Thread: Game Management
View Single Post
  #9 (permalink)  
Old Fri Dec 16, 2005, 02:05pm
blindzebra blindzebra is offline
Official Forum Member
 
Join Date: Dec 2003
Posts: 2,674
Quote:
Originally posted by JCrow
Last night, I did my best. I was working with a guy that was new....

33 seconds left. Dead quiet. Team A's gym. Team A ahead by 1. A1 shooting the Double Bonus. As A1 was preparing to shoot, B1 who occupied the first lane space bends over. The poor kid had a glass eye. It fell out and bounced in the middle of the lane. Al you could hear was, "CLICK...CLIck....click". I closed my fist to signal - "disconcertion of the shooter". A1 airmailed the freethrow. At roughly the same time, the eye rolled across the lane to A2 who kicked it across the court towards Team A's Bench. I immediately blew an Unsportsmanlike Technical on A2 who I was preparing to throw out of the game. But before I could do that.....Coach A gets up from the bench to pick up the glass eye rolling toward him. My partner had ejected Team A's Assistant Coach in the first period. The Coach caught a T in the third period for arguing a 3 second call. So Coach A has to be glued to the bench. When he got up to catch the eye.....my partner called another technical on him for leaving the bench. Thus, leaving Team A with no Coach for the last 33 seconds. We tried to explain to the Table why Team B had just won the game on a forfeit but by then the fans were pretty upset.

My only question is, should my partner have cut Coach A a break on catching the glass eye? I just think the guy was trying to be helpful.


To be serious about your question...since nobody else appears to be...what would have happened if when you saw the eye, you'd have whistled the ball dead, got the eye situation fixed and re-administered the free throws?

No, violation on a kid that really, did not violate, IMO.
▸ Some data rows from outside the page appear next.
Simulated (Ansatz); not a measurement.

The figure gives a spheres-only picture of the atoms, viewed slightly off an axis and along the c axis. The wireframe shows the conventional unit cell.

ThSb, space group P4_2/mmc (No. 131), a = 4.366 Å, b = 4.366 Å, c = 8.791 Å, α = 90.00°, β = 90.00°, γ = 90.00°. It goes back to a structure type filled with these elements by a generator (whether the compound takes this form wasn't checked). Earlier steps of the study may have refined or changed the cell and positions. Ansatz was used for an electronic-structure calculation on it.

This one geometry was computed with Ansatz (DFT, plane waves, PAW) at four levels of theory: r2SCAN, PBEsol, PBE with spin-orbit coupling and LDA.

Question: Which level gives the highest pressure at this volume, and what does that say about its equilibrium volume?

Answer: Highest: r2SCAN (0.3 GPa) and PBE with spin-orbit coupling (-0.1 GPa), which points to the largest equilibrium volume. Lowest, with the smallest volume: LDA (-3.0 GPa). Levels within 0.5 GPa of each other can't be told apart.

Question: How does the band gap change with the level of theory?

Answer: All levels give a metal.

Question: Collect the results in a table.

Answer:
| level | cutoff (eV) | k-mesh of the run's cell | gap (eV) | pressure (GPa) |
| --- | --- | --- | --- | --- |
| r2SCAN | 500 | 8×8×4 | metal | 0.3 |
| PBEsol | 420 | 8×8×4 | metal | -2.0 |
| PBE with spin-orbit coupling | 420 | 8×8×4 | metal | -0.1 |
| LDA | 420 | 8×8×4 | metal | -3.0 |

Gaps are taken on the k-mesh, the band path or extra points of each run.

No T on A2 for possibly just being freaked out, I know I'd be weirded out by an eye rolling at me, so was kicking it really an unsporting act? Heck they might not have even known what it was, they may have thought someone had thrown something on the floor.

No T on a coach for picking up the poor kid's eye. Really was this within the spirit and intent of the rules?